2019 Conundrum 10th Anniversary Red Blend, Wagner Family of Wine, Napa Valley, California, USA.
2019 Conundrum 10th Anniversary Red Blend, Wagner Family of Wine, Napa Valley, California, USA.

It’s a flavor bomb, a tooth-stainer of a red that has fans all over the world. As with previous vintages, the 2019 Conundrum is jammy and packs in the dark berry goodness. Sampling Conundrum for the first time or the 100th you’ll surely detect the dark cherry or plum notes, the leggy red tumbling full and inky into your glass. I have occasionally whiffed a little hint of vanilla in the mix, but this particular bottle had more of the fruit than the spice as defining characteristics. It had a few minutes to breathe but was essentially ready to enjoy right away without decanting, filtering, or similar preparation.

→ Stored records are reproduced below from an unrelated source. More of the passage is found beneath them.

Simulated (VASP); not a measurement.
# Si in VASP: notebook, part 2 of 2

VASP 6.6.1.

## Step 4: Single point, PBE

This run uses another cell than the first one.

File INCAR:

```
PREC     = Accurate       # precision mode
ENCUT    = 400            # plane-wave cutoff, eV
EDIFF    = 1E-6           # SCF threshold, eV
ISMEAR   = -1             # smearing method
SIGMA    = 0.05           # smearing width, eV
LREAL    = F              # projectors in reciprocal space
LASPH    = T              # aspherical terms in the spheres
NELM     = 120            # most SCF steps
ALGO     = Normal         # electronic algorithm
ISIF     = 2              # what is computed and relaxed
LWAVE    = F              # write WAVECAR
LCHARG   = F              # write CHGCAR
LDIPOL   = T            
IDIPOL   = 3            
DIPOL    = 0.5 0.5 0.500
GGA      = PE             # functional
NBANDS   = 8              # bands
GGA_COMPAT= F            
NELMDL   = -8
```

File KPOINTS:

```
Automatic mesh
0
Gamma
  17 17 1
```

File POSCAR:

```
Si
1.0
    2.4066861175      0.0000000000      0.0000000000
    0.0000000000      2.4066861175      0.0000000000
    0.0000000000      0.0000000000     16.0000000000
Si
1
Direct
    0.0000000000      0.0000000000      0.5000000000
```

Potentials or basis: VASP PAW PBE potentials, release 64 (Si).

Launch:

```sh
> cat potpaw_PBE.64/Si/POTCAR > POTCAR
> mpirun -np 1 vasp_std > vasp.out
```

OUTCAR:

Yes the label is eye-catching, but less so than the Wagner name (Notes covers many of those, too) for most oenophiles. On the other hand, I’ve missed recent vintages of Conundrum so the silver did work as a marketing tool.

Polished off this 2019 tonight with a healthy tilapia (white wine, butter, garlic/caper goodness), broccoli, and apple sauce dinner. Trying to make good decisions early and often in 2022, and hoping your new year is off to a similar good start. Thanks for reading and best in the year ahead.

2015 Prelude Francs, Chateau Marsau

Always intriguing when you’re drifting back to older vintages, those that are perhaps less available than selections more readily available on the shelves of your wine store. The 2015 Prelude grabbed my attention—partly because of its catchy label, and partly because it goes back a few years before the recent 2018s I’ve been sampling.

2015 Prelude Francs, Chateau Marsau, Cotes de Bordeaux, France.
2015 Prelude Francs, Chateau Marsau, Cotes de Bordeaux, France.

Unfortunately, this 2015 fell short of my expectations.  It’s Bordeaux profile should have lined up well with many recent bottles covered (with admiration, I might add) in Notes, but the Prelude was just underwhelming. It was very dry, even more tannic, and did not work either solo or with foodstuffs. The 2015 does have aspects of cherry and smoke—which are positives—but it’s just way harsher on the finish.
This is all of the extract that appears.